Your estate will have to pay federal estate taxes if its net value when you die is more than the exempt amount set by Congress. In 2016, the federal estate tax exemption is $5.45 million, and every dollar over the exempt amount is taxed at 40%. The exempt amount adjusts for inflation annually and is expected to increase over time. State estate/inheritance taxes vary. Because they can apply at a lower threshold, your estate could be exempt from federal tax and still have to pay a state death tax.
To determine the current net value of your estate, add your assets then subtract your debts. Be sure to include your home, business interests, bank accounts, investments, personal property, IRAs, and retirement plans. You must also include death benefits from any life insurance policies for which you have any “incidents of ownership.” These include policies you can borrow against, assign or cancel, or for which you can revoke an assignment, or can name or change the beneficiary.

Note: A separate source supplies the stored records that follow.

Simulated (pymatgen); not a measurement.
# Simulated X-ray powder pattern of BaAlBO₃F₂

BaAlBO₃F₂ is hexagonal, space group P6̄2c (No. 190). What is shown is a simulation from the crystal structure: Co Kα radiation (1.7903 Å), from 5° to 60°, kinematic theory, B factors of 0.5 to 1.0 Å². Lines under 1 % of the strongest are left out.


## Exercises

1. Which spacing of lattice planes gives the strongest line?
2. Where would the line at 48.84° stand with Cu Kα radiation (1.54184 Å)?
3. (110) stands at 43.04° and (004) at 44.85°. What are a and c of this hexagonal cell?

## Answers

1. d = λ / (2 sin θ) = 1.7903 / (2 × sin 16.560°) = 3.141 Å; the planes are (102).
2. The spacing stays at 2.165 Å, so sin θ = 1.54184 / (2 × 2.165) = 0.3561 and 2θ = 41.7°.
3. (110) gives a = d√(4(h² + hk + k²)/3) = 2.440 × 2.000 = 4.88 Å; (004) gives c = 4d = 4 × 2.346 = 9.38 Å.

If the net value of your estate is less than the exempt amount, you’ll pay no estate taxes. But if it’s more, every dollar over the exempt amount will be taxed.
So, what can you do to get the most out of your estate tax exemption?
1. Married? You can “double” your exemption. By setting up an A-B living trust, both spouses can use their estate tax exemptions, protect up to $10.9 million (in 2016) from estate taxes, and save up to $2.18 million in federal estate taxes. As the exemption increases with inflation adjustments, you will be able to save even more for your family. This type of estate tax planning can be done using a will, but you would not avoid probate or enjoy the other benefits of a living trust.
2. Check the wording. If you already have an A-B living trust, make sure the language to use your exemptions is flexible and does not state a specific dollar amount (e.g., $1 million or $2 million). Instead, it should apply a formula or use language such as “the amount that is exempt from estate taxes at the time of the grantor’s death.” Your attorney will know the best way to handle this.
3. Shift assets. If you and your spouse have separate trusts, you may need to move assets from one trust to the other as the exemption increases.
4. Switch to a trust. If a will is the centerpiece of your estate plan, consider changing to a living trust now. It will probably cost more initially, but it can avoid probate, prevent court control of assets at incapacity, and will give you more control over the distribution of your estate after you die. For most people, a living trust is a far better estate planning tool.
5. Make gifts. If you have a sizeable estate, you may want to consider giving some of your assets now to the people or organizations who will receive them after you die. Why? First, it can be very satisfying to see the results of your gifts — something you can’t do if you hold onto everything until you die. Second, gifting is an excellent way to reduce estate taxes because you are reducing the size of your taxable estate. (Just make sure you don’t give away any assets you may need later.) As is the case with any legal strategy, there are right and wrong ways to do this. If this is something that interests you, check with your attorney before you make any gifts because there can income tax implications if the “wrong” assets are gifted. However, with the exemption currently so high, many families will be able to give as much as they want to family members without having to worry about gift taxes.
6. Remove assets from your estate at a discount. If your estate is larger than the exempt amount (or larger than two exemptions if you are married), your attorney can suggest some additional planning options that will let you transfer assets to your loved ones at reduced values, leveraging the amount of your exemption(s). Some of these options may be discontinued in the future, as the IRS and many in Congress seem to always be looking for more ways to increase tax revenues. So this is an excellent time to incorporate them in your planning, while they are still available.
7. Review your plan annually with a qualified attorney. Your estate plan is a snapshot of you, your assets, your family, your goals and the tax laws in effect at the time it was prepared. Any time one of these changes, you need to review your plan. This year is a perfect time to have your plan reviewed.